Thunder Bay Builders
- Written by: Jeanee Dudley
- Produced by: James Logan
- Estimated reading time: 4 mins
In 1993, William McDonough founded Thunder Bay Builders (TBB) as a small residential and commercial remodeling business. Over the years, the company grew, serving customers in central western Florida. When the economic downturn destroyed the housing market, however, the company found new ways to stay afloat. Now, the company serves as one of only a handful of successful sinkhole remediation businesses in the state.
Matt O’Brien, president of TBB, has been with the business since 2007. “I had opened a furniture store in Stewart, Fla.,” O’Brien explains. “I became involved when TBB decided to start a new division. Sinkhole work was a revision for the company. Since the beginning of the division TBB has experienced growth year after year.”
O’Brien purchased the company in September 2013. He works with a team of 37 dedicated employees, including more than 25 in the field who take on the dangerous task of repairing sinkholes that threaten homes and communities. The crew operates from a main location in Spring Hill, Fla., which houses office space and a 5,000-square foot warehouse. TBB also has a satellite office in Largo, Fla. The team performs sinkhole remediation work in the area known as “Sinkhole Alley,” encompassing Citrus, Hernando, Pasco, Hillsborough and Pinellas counties along the state’s central Western Coast.
Dirty work
“Some jobs you are drilling and the yard next to you disappears,” O’Brien explains of his team’s projects. “You just have to wait until the ground stops dropping out. If it is disappearing at the surface, then sand and soil has been disappearing from the under the ground for some time, spreading the void upward to the surface. A homeowner may have been walking on nothing but grass.”
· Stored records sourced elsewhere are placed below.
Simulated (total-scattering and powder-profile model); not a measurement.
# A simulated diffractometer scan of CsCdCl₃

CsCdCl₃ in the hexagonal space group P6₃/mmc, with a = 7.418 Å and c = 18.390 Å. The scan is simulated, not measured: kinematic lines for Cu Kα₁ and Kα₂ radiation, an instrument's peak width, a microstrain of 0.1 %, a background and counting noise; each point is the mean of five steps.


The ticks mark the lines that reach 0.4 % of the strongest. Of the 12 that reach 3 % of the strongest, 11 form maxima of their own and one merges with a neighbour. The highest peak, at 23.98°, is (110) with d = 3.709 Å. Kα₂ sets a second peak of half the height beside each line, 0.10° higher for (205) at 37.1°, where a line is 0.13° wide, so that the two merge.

There is a dangerous aspect to the company’s work. O’Brien explains that once a hole forms, it will eat its way back until it stabilizes. “We have never lost anyone and I have never known of anyone in our industry who has fallen in and died,” he notes, “Though our vice president fell into a sinkhole while working for a different company. They had to dig him out. He was quite a bit younger, working on a project and standing on a drill rig that fell in the hole.”
Normally, homeowners see cracking and call an insurance company. Customers may not see a void or hole, but O’Brien says there are definitive signs. Engineers test the soil and if weak soil or a void is found, TBB comes in. To repair the sinkhole in the ground, the team pumps a concrete mixture called grout through casing to fill the void.
“Our projects range from 10 cubic yards to 800 cubic yards,” he continues. “Often, we’ll find a decent sized hole under a house. We bring our drill in, implanting a three-inch casing using a water drill so we can tell when we lose circulation. We leave the casing in the ground and pump grout, pulling the casing out of the ground until we get to grade. We have an engineer on-site all the time. Hernando County is best known for these sinkholes, though we see them throughout our service area. I have seen one that was 4 feet wide and so deep I could not see the bottom.”
Shifting focus
The sinkhole market has become increasingly difficult market in Florida over the last few years. In regions that have sinkholes, the only insurance that will cover these issues is the state-run Citizens Insurance. “They control the market and they have passed some legislation that makes it much more difficult for homeowners to file for claims and see them through,” O’Brien explains. “In a few years, we anticipate having to be ready to change course again to keep growing. Sinkhole work will diminish. We don’t do commercial work now. We would like to stay with residential contracting.”
While sinkhole repair has been the bread and butter of TBB’s business for several years now the team is getting back into residential construction. “We are just getting our feet wet,” Obrien notes. “We haven’t built anything yet, but we have brought on a person to run our homebuilding division. We have obtained proprietary plans from architects to get started.” The crew has just started building the first spec home that will hopefully segue into a larger market share in residential construction.
O’Brien estimates that 2014 will be the company’s biggest year yet. “By 2015 we’ll be looking to have the next division operational,” he explains. “We will concentrate on making that profitable. As sinkhole work declines we are confident homebuilding will go up.”
The company’s strong commitment to quality and safety will help the business remain stable throughout the transition. Whether filling sinkholes or building new homes, clients find Thunder Bay Builders a reliable, service-oriented contractor.